Most projects start with the furniture...but the furniture may be the biggest constraint
At the start of almost every workplace design project intended to align place and space with an objective for higher performance, our clients begin the conversation with the furniture. But the furniture is actually their biggest constraint.
When I say they start with the furniture, I mean that at the inception of the project we are usually presented with some form of legacy space standards or a quest to establish a new space standard as the first data driving planning and decisions about the workplace.
Furniture dealers are frequently the first of the client's consultants to show up in project planning. Naturally, then, the design brief presents space needs as multiples of workstation configurations. Then, the test fits for site selection present the space as a collection of blocks representing those workstations. No conversation about how work is done or will be done has been part of the process yet, but major decisions about the required amount of space, the budget for the project, and the place where the company will move will get made simply on graphics and metrics about furniture configurations.

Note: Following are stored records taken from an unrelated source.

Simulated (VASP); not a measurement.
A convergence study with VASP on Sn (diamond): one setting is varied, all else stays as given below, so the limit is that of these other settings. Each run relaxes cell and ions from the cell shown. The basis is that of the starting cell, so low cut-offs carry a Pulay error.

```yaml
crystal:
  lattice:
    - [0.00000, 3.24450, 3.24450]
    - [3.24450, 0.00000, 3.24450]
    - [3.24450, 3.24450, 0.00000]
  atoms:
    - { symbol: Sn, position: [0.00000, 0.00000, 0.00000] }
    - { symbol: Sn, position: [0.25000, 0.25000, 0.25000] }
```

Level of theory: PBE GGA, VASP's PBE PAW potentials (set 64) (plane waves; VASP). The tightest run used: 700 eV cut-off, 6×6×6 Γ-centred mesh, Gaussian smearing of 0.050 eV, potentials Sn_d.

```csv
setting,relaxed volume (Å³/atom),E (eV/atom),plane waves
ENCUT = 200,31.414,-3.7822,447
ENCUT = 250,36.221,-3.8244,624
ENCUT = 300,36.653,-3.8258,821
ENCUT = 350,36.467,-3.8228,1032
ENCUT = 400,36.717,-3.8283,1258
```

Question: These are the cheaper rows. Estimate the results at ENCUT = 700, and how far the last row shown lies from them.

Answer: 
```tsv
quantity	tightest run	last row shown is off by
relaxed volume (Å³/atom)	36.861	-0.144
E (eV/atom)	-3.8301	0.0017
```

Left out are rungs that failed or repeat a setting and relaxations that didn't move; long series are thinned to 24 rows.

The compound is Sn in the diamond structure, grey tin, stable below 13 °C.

The ubiquity of the "standard" is based on assumptions about the individual workstation as the foundation of all planning – the assumption that people want or need a "home base." This is the more friendly translation of the old management demand for presence as the base metric of work. In under-performing companies, it is the comfort provided to staff anxious about exposure in the new world of work. In most forward-moving organizations, however, we know that the workstation is empty most of the day.
Most top-performing people now seek a home base that is in the problem, the project, the team. They collect where the action is, not where they have been traditionally assigned. They configure presence dynamically, occupy places flexibly, and shape their spaces and toolsets for best application to the matter at hand.
The next decisions that leading companies will make about the workspace reflect the reality that "mobile is eating the world." The desk is already dead. The iPad is the individual workstation, and the 100-inch display is the team workstation.
These are signals that the start of the workplace planning and design project ought now to have a foundation in the purpose of the organization and the work of its teams. Get out of the way and give them a place that makes them effective.
If you start with the furniture, in the conventional sense, you are already in the past.